In recent weeks I have been hit with 2 copyright notices for my books on Amazon.  The first thing that comes to mind is ‘OH SHIT!’.  The thought of being sued for infringing on their trade mark is something scary, something that I don’t want to get involved in.  I only want to publish books on Kindle, give the buyers something they will truly enjoy and collect my royalties every month.

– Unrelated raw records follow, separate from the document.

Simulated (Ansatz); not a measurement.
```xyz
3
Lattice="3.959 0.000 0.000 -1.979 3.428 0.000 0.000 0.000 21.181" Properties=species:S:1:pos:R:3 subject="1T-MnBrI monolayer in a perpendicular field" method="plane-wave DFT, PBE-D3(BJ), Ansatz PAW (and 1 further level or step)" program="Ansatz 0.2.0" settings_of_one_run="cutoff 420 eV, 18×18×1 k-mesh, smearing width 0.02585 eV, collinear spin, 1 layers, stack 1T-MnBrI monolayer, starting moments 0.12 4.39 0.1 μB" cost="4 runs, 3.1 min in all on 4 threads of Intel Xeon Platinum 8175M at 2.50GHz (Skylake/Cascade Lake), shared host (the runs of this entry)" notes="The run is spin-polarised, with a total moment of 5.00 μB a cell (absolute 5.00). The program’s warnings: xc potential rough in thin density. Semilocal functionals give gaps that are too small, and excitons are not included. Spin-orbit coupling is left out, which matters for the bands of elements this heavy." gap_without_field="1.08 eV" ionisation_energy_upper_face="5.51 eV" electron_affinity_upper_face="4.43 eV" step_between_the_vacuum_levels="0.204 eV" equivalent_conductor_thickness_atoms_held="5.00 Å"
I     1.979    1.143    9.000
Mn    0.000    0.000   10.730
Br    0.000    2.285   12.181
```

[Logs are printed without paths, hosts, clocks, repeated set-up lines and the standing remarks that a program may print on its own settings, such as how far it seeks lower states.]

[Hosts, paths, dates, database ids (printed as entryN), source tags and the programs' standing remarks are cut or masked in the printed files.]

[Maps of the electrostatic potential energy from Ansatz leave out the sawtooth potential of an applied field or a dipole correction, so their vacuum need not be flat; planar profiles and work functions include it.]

I received my first notice in November 2016, I ignored it and didn’t even read it.  It was when I couldn’t promote my book or do advertising with my book that I started to investigate further.  A few days prior I received an email from Amazon without noticing it.  My email is pretty clogged up, I signed up to too many email lists.
Text is blanked out for legal reasons


I went back and looked at it and noticed I had infringed on a massive company’s Trademark term.  I went through all of the emails from Amazon and there it was, an email address of the company which I had infringed on.  I read the email and Amazon said it does not get involved in third party disputes, so I emailed the 3rd party and within 24 hours I received an email back from them.


The Email

The email I received was the polite, professional and stated exactly what I had done wrong, it was a term (word or words) that they owned.  I emailed them very apologetic and removed my titles from Amazon Kindle, CreateSpace and Audible.  I rubbed my hands clean and thought it is all over, I could concentrate on what was important, building up my Kindle business.
I sent them an email explaining I had received an email from Amazon stating I had infringed on their copyright term.
1st email to 1st company
A day later I received this email from them.
email received 1st company



2nd Copyright Infringement

After the first case had finished I thought I was in the clear.  Well, I had thought too quickly and it was not meant to be.  A few weeks later I received another email from Amazon stating that I had infringed on another term, this couldn’t get any worse!  This term took out 3 more of my books, now I was down a total of 6 books.  the worst thing about this was 3 of them were box sets.


The term holder sent me details of the trademark I had infringed, a certificate to show he owned it and the link to the USPTO trademark website.  I looked for his registration number and there it was, his trademark for his term.  I had well and truly infringed upon him, but the fact of this one was he didn’t own the trademark till November 2016 and I published the book in June 2016.  I read more and saw he first used the term in the 1990’s so he had been using it a long time.


I asked him what he wanted to do and he gave me three options
  1. Change the word used in my publication other than the term.
  2. License the use of the trademark from him
  3. Stop publishing and distributing your publication, cease and desist.
He preferred that I cease and desist publication and distribution.


I decided on number 3, it was hard to swallow but I knew it was the smartest decision.


Lesson Learned

Even though this was difficult and annoying to do because I had worked hard on the books, getting them up, investing not just my money but time into these books, for me it is better to walk away with a warning than a law suit on my hands.
This has made me a smarter business person, and it now makes me think that there is a bit more research that needs to be done than just the keyword research.


What Now?

It’s really back to business, doing what I normally do, create books, work on the business and grow it so I make more money.  This is just a small stumbling block that I have come out clean on the other side, I am not suffering from it, it is something that has made me smarter and more knowledgeable.


How Can You Avoid This

Avoiding this is really easy.  When doing your keyword research you think you’ve found a fantastic keyword, well think again.  Before you jump full force into the keyword, do a bit of a background check on it.  Do a few searches online and see whether it is owned by someone, if you do find the term owned by someone you have two options to find out what you can do with it.
  1. Leave it alone and move onto the next keyword
  2. Email the copyright holder and ask whether you can use it or they will give you permission to use the term.


  • I would personally leave the term alone as the copyright holder can change their mind at any time and then you will be screwed


The best place to search is the USPTO website for trademarks in the USA –


Final Thoughts

Always be aware that this can happen to you too if you publish in a keyword which is trademarked or copyrighted.  Just be mindful of this fact and do prior research so you don’t waste your time or money when in fact those same resources can be used on something which will be more profitable for you.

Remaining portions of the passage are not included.